Trinity College of Music 26-28 June 2007

Three days of music with harps galore of all shapes and sizes made for a seductive experience. The harp is such a visually attractive instrument that an illustrated report seemed appropriate.

 

The sponsors brought a lorry load of harps from Paris, exhibited them in the Theatre Studio, and had given Trinity an Atlantide Prestige instrument. The festival began with a duo-recital by Trinity professors Gabriella Dall'Olio and Anna Noakes, both of them distinguished soloists.

I was able to attend but a small proportion of the events on the following days.

 

 

Next morning Dall'Olio took part in a concert of music by Sue Rothstein, including some world premieres.Small junior students showed commendable grasp of rhythm and played little teaching pieces more than competently, quickly showing us why they took up that instrument. More advanced students brought developed skill to their pieces.

 

 

 

 

Towards the end of the morning we had a display of the harp in context, with singer (the excellent Maya Sapone) and a dancer (marking Trinity College's association with Laban).

 

Gabriella Dall'Olio (Trinity's Head of Harp Studies) and Rothstein herself took part in premieres of her latest concert pieces. And finally one of today's great harpists, Sioned Williams, was supported by string quartet in Rothstein's new Lament.

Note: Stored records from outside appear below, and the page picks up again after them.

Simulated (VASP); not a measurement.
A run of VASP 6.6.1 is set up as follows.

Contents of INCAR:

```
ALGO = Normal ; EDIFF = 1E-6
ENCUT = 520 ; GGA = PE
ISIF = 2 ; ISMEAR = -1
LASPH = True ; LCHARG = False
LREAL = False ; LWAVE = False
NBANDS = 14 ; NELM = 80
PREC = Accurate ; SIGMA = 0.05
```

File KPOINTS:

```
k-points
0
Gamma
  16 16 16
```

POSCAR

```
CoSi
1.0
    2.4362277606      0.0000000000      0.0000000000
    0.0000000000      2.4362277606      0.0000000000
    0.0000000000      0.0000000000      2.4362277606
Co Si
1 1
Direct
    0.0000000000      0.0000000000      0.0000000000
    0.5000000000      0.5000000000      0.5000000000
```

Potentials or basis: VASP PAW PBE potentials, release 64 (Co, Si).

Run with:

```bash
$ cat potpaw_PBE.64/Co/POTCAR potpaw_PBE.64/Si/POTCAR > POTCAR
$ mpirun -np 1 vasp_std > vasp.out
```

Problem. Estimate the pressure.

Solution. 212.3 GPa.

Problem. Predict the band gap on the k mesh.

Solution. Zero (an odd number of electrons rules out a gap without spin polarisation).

Disconcertingly all that music was in a determinedly traditional idiom, unruffled by any discordant ugliness, as if the 20th century had not happened, let alone the 21st !

And this is a theme which will have to be returned to summing up the festival as a whole - another is the instrument's unique gender exclusivity, q.v. my photos!

In the afternoon there was a recital in which I enjoyed Debussy's Danses Sacrée & Profane (Maria Chiossi and string quintet), with Dan James' bass sounding as sonorous in Trinity's lovely Peacock Room as do massed basses in the acoustically revamped RFH !

Because of a noisy military veterans event being prepared outside the Peaock Room, Isabelle Moretti's public master class had to be transferred to St Alfege Church nearby.

She urged a pupil to tackle Fauré's Une châtelaine en sa Tour more slowly and to adjust her pianissimo to the acoustic, but failed to make herself audible for the audience; a microphone would have helped. And time limits precluded actual work with the student, who had to content herself on this occasion with Moretti's general performance philosophy.

From the programme I noted that there was a Jazz Harp recital and workshop, but - surprisingly for a college noted for its espousal of contemporary music - virtually nothing on the contemporary harp.

Berio's Sequenza II (1963) was not to be heard, nor anything that it has surely spawned, save for Donatoni's Marches in the Dall'Olio/Noakes recital which launched the festival.

My visits to the Camac Harp Days finished with a showcasing of one of Trinity College of Music's strengths. Frances Kelly (Professor of Early Harp) had organised an afternoon concert with flutes and strings from the thriving Early Music Department, in which Frances demonstrated her "triple harp" (which is more suitable for baroque repertoire) and she followed with a lecture demonstration on the harp in Handel's time - she has an acclaimed recording of Handel's harp concerto, newly reissued together with the organ concertos, on Hyperion Dyad CDD22052, hugely enjoyable.

Most successful was Kelly's arrangment for ensemble of the blind 18 C. harpist/composer J.Parry's Lesson 1, with each of its movements taken in turn by three advanced students (illustrated) to great effect.

In thanking all concerned, Frances Kelly made an important point - so busy are all the students with exams, recitals etc etc at this time of year, that getting her complicated afternoon event together involved horrendous logistics (and I guess that applied to the whole week) making organising rehearsals very complicated.

That goes a long way towards explaining the slender attendances of non-harpist students in the modest audiences. Everyone found those events they could get to highly rewarding.

I look forward to the next Camac festival but perhaps a more propitious slot could be sought?

And why not try to involve the College's Composition Department by exploring funding for a new harp piece? That might help to achieve wider interest within the College (and for the public) with involvement in the harp as an instrument of the future too.

Whereas contemporary idioms are well established for piano teaching (q.v. for example the Spectrum series) there seems to be a problem with plucked instruments, which might limit the general musical development of young girls (only?) who choose to take up the harp? I have been interested to learn that Aldo Clementi [mode 182] has responded to the guitar repertoire being 'tied to a few keys that exploit its open-string sounds', by becoming himself one of the composers for guitar dedicated to 'finding ways of avoiding the instrument's stultifying tonal traditions'. An equivalent is needed for the harp.

A final note about the efficient organisation of the Camac Days by Gabriella Dall'Olio and her numerous colleagues. Stage management of the concerts was smooth and fast, and it was almost a balletic pleasure to watch the harp-moving between items!

And special congratulations to those responsible for the excellent, anonymously produced programme book. Looking to the future, there were even glossy burgeoning CVs of everyone who took part!